By Cory Levine, Wall Street & Technology
The financial services industry's effort toward secure authentication for online financial transactions was bumped up a spot or two on the old to-do list last week. The Federal Financial Institutions Examination Council (FFIEC) released a list of frequently asked questions, clarifying some of the lingering issues surrounding last year's guidance on risk-based authentication. Meanwhile, the Financial Services Technology Consortium (FSTC) announced its intentions to improve how financial institutions authenticate themselves to users, to curb phishing, pharming, spoofing and malware attacks.The FFIEC's release seems to further muddle precisely what the regulators expect, stating that the use of multifactor authentication is not required. However, the document does specify that, based on the level of risk involved, there are multiple circumstances under which single-factor sign-on is insufficient and points to "layered security" and "other compensating controls" as alternatives. The document goes on to provide very vague definitions of this very vague terminology, and those responsible for online security are left shrugging.
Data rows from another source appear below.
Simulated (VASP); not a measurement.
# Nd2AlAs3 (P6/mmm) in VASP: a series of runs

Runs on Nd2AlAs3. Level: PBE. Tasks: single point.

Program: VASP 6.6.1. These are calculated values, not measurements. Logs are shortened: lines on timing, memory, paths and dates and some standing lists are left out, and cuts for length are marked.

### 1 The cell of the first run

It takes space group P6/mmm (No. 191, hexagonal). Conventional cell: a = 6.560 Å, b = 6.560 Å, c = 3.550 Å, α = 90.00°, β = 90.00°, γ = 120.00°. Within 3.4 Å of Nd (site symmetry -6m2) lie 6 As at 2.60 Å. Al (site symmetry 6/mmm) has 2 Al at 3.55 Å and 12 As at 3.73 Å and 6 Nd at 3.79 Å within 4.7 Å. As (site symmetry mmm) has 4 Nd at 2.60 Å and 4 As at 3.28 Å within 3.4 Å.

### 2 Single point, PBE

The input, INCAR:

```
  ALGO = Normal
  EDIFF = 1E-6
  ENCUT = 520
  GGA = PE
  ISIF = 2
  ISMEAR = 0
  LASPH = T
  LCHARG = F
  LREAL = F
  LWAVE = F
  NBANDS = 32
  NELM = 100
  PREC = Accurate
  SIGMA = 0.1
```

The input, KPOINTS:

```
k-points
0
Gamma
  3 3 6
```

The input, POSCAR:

The FAQs do make some notable clarifications. For instance, while a financial institution can rely on a risk assessment performed by a service provider, risk management in online transactions is ultimately the responsibility of the FI. And rather than simply ramping up security across all types of transactions, institutions must use risk-based solutions. Checking an account balance and transferring funds should likely have two different means of authentication according to the guidance, with the former being less robust than the latter. The FFIEC also noted that a customer may not opt out of additional authentication controls, and that even though the customer may want to take on the risk, doing so would undermine regulators' intentions and the FI should impose authentication tactics.
Also making news last week was the FSTC, which announced a "major project" to develop agreed-upon technologies and methodologies for mutual authentication. This new effort is, in essence, a spinoff project of the FSTC's recently completed Better Mutual Authentication project, which sought to define the industry requirements in online authentication. Said Dan Schutzer. executive director of the FSTC, "With this project, we intend to leverage and influence existing technology and social initiatives coming out of the computer and communications vendor community to address our needs in financial institutions' Web site and e-mail authentication. This will include making many of these solutions from the vendor community more workable through cooperation and partnership with institutions throughout North America and beyond."